I know this may sound like a crabby post, but it's not - really. Aug 2, 2006 I posted a poem "You Were There" written about a dear friend 25 years ago. Another friend found it and submitted it for publishing a couple of years later - it was printed. The friend who found it didn't 'get' it. It said something completely different to her, and probably to everyone who read it in the magazine, than my heart was saying about my friend. My point was he cared enough to look beyond the surface and get to know me enough to understand. He was there. Even though eventually we saw each other only occasionally, it was like we were never separated each time we got together. He wasn't my lover. He wasn't a threat to my children or marriage; he was my friend. Time has ended our interaction, but inside, he still is there.
Let's say sometimes I don't communicate well. There are a few people who 'get' me; there are many more that say 'cool' and obviously have no clue what I was talking about. That in itself really isn’t a problem to me. I’m satisfied when a poem or piece of artwork speaks to someone in a personal way even if they don’t see what I really meant to convey. I’m sure there are many times when I see a wonderful meaning that does not remotely go with what a person thought as they were writing. I think the interplay of ideas is important, not the single vision. Yet there are times when I want or expect to be understood. No explanation, no discourse on what and why, just understood.
I have a friend who is a past English teacher. But more than that, he is a kindred spirit. He thinks deeply and has great insight. So last week I sent him an unfinished manuscript. It’s a lengthy story in poetic form with a basis in personality studies.
It was begun as an attempt to mentally right a wrong perpetrated by an ill thought activity during an otherwise innocuous waste of time known as teacher inservice. The leader had us test to establish our personality types then divided us into groups and had us vote one personality type “off the island.” This was supposed to help us see how badly we needed each other regardless of personality conflicts. I was the spokes person for my group and this activity made one of my dear friends so mad at me we barely spoke the rest of my last year in public education. Everyone was mad at everyone. Gee, that really united us!

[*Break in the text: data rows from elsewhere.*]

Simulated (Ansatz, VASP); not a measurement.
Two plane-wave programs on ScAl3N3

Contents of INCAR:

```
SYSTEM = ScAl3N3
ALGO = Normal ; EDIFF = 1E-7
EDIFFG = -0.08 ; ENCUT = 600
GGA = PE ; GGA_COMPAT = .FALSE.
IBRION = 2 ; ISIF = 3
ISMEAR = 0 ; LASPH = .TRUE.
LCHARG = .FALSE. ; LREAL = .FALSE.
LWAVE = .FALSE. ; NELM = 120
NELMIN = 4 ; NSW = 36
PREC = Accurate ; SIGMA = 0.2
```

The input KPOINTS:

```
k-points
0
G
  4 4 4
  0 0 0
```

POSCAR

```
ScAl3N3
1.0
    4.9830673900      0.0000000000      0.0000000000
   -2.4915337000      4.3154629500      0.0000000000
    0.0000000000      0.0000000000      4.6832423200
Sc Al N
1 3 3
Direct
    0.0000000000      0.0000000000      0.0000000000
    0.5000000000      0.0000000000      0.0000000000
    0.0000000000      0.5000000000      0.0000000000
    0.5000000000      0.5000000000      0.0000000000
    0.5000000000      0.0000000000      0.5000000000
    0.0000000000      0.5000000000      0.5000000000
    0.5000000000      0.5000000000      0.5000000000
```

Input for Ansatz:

I’ve been writing it for some time and am ready for the climax and the clincher. So I sent it to my friend to see what he would make of it and how he would see the characters, etc. I knew that he might draw his own conclusions because he is a deep thinker. I was prepared for that. I wasn’t the least prepared for what I got.
“I really enjoyed reading “. . . .” You have a great imagination! You bring real personality out of these likable beasts. Your narrative flows with an engaging momentum. . . . . . . . . I’m not sure how to advise you about what to do with this ballad. Have you considered illustrating it? As an . . . experienced English teacher, I had to make some suggestions for punctuation and in a few cases word choice or spelling. Good Work.”
Sigh.
The picture is of my iris garden. I moved my irises into three terraces this spring. Yea! they bloomed!